[comp.lang.misc] Re^2: Closures

kers@hplb.hpl.hp.com (Chris Dollin) (01/22/91)

Ken Dickey writes:

   ldo@waikato.ac.nz (Lawrence D'Oliveiro, Waikato University) writes:

   >The only surviving language I know of that implements a proper
   >closure facility is POP-11. Some LISP hackers seem to think they've got
   >closures too, but they haven't--all they've got is an almost-as-useful
   >kludge that requires call frames to be allocated on the heap.

   Try Scheme and Common Lisp.  There are some very good compilers in
   both camps which typically use stack frames and allocate only on the
   heap where needed.  Note that closures which may be captured (e.g. in
   global variables) are required to be heap allocated--or you don't have
   the power of full closures.

Ken (and others) seem to have fallen into the accidental terminological trap
that Lawrence has set. In Pop, the term "closure" has traditionally meant a
procedure created by partially applying some given to procedure to some
collection of arguments. Partial application has a concrete syntax like a
decorated procedure call (see below). As a (trivial) example, if we 

    define pr_them( x, y ); lvars x, y;
        pr( x );
        pr( y )
    enddefine;

then |pr_them(% 42 %)| is a procedure that, when applied to some argument A,
will print A and then print 42 - note that the frozen argument 42 is the
*rightmost* of the original argument list (due to Pop's open-stack nature).

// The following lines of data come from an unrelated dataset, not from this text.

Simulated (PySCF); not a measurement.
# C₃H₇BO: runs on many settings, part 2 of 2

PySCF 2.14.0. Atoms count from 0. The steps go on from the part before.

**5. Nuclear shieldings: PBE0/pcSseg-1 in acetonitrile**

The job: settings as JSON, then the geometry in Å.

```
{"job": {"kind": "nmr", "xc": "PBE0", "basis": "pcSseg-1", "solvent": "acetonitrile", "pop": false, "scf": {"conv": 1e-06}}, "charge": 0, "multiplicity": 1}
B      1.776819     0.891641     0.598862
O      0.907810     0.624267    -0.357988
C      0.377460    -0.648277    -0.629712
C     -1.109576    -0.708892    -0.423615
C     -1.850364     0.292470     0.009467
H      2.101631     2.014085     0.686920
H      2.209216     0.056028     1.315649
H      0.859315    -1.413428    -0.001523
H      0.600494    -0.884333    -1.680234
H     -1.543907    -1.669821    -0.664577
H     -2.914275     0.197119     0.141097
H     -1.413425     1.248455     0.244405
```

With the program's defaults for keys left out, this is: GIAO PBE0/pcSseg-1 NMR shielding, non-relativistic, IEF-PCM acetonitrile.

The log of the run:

Lisp hasn't got closures (partial applications), although it does have closures
(lexically-scoped functions exported out of their binding environment). In Pop,
closures are used to *implement* closures ....

Partial applications are dead useful. I wouldn't be without them - where you
use them, they're a lot handier than having to write out a suitable
lambda-expression. They do induce a tendency to organise argument lists in a
particular way - with the most "freezable" arguments at the right - which may
or may not be a good thing.

As a sidenote to discussions elsewhere on function composition, I offer

    define run_them( f, g ); lvars f, g;
	f(); g()
    enddefine;
 
Now |run_them(% F, G %)| is the composition of |F| and |G|. (Arguments? Oh,
they're on the stack. F takes its args of the stack and puts its results back
on; ditto G. I wouldn't be without the open stack, either.)



--

Regards, Kers.      | "You're better off  not dreaming of  the things to come;
Caravan:            | Dreams  are always ending  far too soon."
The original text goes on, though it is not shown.